I can also attest to the value of joy as a form of education in marginalized communities that I am not a part of. Never will I think of B-CC and not immediately recall last year’s Culture Day. Indigo, lilac, dijon. Silk, chiffon, satin. Decked out in our culture’s finest with our hands lugging traditional dishes, students of numerous backgrounds and affinity groups showcased clothing and food from countries all around the world. Our conversations delved into the actual history and traditions of these countries, leading students to find shared delights and struggles between their cultures.

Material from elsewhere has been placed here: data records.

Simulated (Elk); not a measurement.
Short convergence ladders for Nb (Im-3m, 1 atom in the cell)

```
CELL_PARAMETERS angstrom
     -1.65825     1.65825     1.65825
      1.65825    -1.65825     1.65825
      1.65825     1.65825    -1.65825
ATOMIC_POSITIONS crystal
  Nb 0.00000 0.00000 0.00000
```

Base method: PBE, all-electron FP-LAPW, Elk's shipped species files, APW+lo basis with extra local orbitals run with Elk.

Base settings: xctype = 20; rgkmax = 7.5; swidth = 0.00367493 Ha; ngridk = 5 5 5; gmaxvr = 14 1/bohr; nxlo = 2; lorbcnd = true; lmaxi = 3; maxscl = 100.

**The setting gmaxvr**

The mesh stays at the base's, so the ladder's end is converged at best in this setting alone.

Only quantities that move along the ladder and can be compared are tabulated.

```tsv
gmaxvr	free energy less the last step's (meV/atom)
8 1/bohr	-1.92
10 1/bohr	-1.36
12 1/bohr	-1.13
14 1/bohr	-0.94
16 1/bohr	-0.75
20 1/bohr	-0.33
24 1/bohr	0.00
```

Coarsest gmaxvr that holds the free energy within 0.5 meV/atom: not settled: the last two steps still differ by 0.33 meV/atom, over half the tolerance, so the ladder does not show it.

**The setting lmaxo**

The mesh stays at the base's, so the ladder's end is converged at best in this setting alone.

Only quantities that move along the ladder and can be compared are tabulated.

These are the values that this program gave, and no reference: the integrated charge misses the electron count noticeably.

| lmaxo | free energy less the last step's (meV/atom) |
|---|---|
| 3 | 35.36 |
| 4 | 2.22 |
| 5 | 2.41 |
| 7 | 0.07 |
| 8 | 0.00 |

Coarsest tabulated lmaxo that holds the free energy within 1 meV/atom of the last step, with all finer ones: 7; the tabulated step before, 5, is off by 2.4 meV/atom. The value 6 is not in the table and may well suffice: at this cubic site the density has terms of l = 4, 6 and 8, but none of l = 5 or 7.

However, joy as a form of education is not an alternative to the more emotionally taxing ways of educating oneself. Learning about a system of oppression and your relation to it in a more comedic or easygoing context does not mean your work is done, and we will all join hands to declare world peace.

Nor does it mean that you can seek out lighthearted mediums and spaces in a haphazard manner. From checking (not assuming!) that you can enter a space that’s traditionally for a marginalized group to avoiding voyeurism, practice humility as you go.

Hopefully, during that process, this supplementary option of educational joy will ease emotional distress and even deter some of that “political polarization” that students have highlighted. After all, joy has an undeniably humanizing effect.

When you make these connections with people, it’s harder to walk away from them and whatever they find important—even if that’s a rock.